Wednesday, November 24, 2010

Brian Eno on U2, Talking Heads and his love of minimalism

Brian Eno has opened up about what drew him to work with Talking Heads and U2.
Already established as an artist in his own right, Brian Eno hooked up with Talking Heads at an important junction in the band's career. Pushing them into new directions, the producer helped the group break through barriers.
Later earning global fame for his role in U2's output, Brian Eno has revealed what drew him to work with these acts. Speaking to a German radio station, the producer reflected on his love of Minimalism.
“I appreciate minimalists. So, I always like people who get big results without very much action. I think this is because… I’ve always liked minimalists actually, when I was a kid the first painter I really liked was Mondrian" he said.
"It struck me as magic that someone could do something so simple as those, you know, those typical Mondrian pictures with three primary colours, that something so simple could have such an effect on me. And I was always much more impressed by that kind of magic than the people who used every trick in the book and every colour and, that didn’t seem like magic to me."
Continuing, the producer insisted that obsessed musicians are key to his work. "Now, I think anything good comes either out of excitement or out of obsession: you don’t have to be excited to be obsessed and you don’t have to be obsessed to be excited. But you’ve got to be one or the other, or some mixture of the two, to do anything."
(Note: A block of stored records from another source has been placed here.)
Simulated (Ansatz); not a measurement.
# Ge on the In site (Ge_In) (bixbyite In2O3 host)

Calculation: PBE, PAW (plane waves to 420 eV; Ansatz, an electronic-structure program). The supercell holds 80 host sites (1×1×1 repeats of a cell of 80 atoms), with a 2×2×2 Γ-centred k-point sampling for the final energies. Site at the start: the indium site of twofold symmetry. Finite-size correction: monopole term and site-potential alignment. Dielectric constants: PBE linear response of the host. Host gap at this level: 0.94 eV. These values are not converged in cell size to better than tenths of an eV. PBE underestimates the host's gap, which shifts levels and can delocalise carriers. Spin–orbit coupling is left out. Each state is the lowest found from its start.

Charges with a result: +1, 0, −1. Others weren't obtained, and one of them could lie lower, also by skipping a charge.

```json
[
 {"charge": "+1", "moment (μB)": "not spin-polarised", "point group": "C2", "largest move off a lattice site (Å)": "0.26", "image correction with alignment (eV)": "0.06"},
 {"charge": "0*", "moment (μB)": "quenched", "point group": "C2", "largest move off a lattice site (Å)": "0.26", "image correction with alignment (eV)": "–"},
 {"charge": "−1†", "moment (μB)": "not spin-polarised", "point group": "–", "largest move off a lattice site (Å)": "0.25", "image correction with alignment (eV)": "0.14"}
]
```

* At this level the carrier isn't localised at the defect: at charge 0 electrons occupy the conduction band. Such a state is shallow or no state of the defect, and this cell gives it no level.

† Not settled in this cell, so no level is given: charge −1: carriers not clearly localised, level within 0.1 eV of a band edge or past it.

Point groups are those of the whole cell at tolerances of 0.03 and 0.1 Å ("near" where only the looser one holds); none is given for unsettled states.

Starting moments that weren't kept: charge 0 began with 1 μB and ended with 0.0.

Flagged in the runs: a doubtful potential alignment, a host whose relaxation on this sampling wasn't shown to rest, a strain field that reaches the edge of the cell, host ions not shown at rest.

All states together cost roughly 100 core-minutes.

Referring to some past musicians, Brian Eno used Talking Heads and U2 as an example. "To give you an example, I think Tina Weymouth was one of the great bass players, but she isn’t on any normal standard a good bass player. You know if you asked her to play a line from some Bootsy Collins song or something, she probably couldn’t do it, but she just did something that worked so well for that band".
"Well the same is true of Adam actually, in U2. You can’t imagine U2 without Adam; you simply couldn’t imagine that band. But he’s not in the sort-of typical sense ‘a good bass player’, he’s just exactly the right bass player for that band."
Brian Eno's new album 'Small Craft On A Milk Sea' is out soon.